Direct Impacts on Energy Systems
Estimates of total energy use from IoT devices are unavailable, but previous experience with energy use of household electronics provides an indication of likely patterns of local energy use. Ryen et al. (6) produced estimates of the number and type of consumer electronics in U.S. households, as well as the energy associated with their use. According to the study, active power use of specific consumer electronics products rose about 30% between 1992 and 2007 while standby power consumption fell about 60%. However, although active power use may have increased, these devices gained a lot of functionality over this time, with greater processing power, larger screens, and related improvements.

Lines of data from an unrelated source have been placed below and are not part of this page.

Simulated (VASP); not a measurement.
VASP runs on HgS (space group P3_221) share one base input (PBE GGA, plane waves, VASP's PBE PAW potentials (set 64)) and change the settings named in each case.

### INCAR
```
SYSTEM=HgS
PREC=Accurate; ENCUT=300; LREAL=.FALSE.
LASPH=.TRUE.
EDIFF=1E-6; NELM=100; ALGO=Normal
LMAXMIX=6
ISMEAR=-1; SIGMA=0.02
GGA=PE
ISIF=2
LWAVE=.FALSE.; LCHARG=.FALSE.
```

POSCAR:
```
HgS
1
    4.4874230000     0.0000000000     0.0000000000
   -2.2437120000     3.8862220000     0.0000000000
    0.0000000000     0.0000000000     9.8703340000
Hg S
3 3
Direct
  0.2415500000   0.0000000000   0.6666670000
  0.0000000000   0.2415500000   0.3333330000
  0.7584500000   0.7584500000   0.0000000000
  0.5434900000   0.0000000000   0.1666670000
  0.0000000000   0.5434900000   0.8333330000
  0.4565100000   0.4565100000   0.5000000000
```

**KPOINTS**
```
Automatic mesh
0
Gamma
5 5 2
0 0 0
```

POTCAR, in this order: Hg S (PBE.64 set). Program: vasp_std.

Assuming that the energy intensity trend for IoT devices follows that observed for consumer electronics, IoT technology also has the potential to reduce the energy use of the systems into which it is embedded. A growing body of literature on the energy impacts of the IoT suggests benefits to the energy system through smarter use of resources. For example, Shrouf and Miragliotta (3) suggest that the IoT would enable energy data harvesting that could be used to optimize energy use in industrial production processes. Similarly, in the transportation sector, the IoT has enabled more advanced adaptive traffic control systems, which can reduce congestion and thus improve fuel efficiency (4). Smart homes and smart offices could also rely on IoT devices to optimize thermal management and even lighting, and the IoT could support more efficient operation of electricity systems, improving demand management and the integration of renewable resources (7).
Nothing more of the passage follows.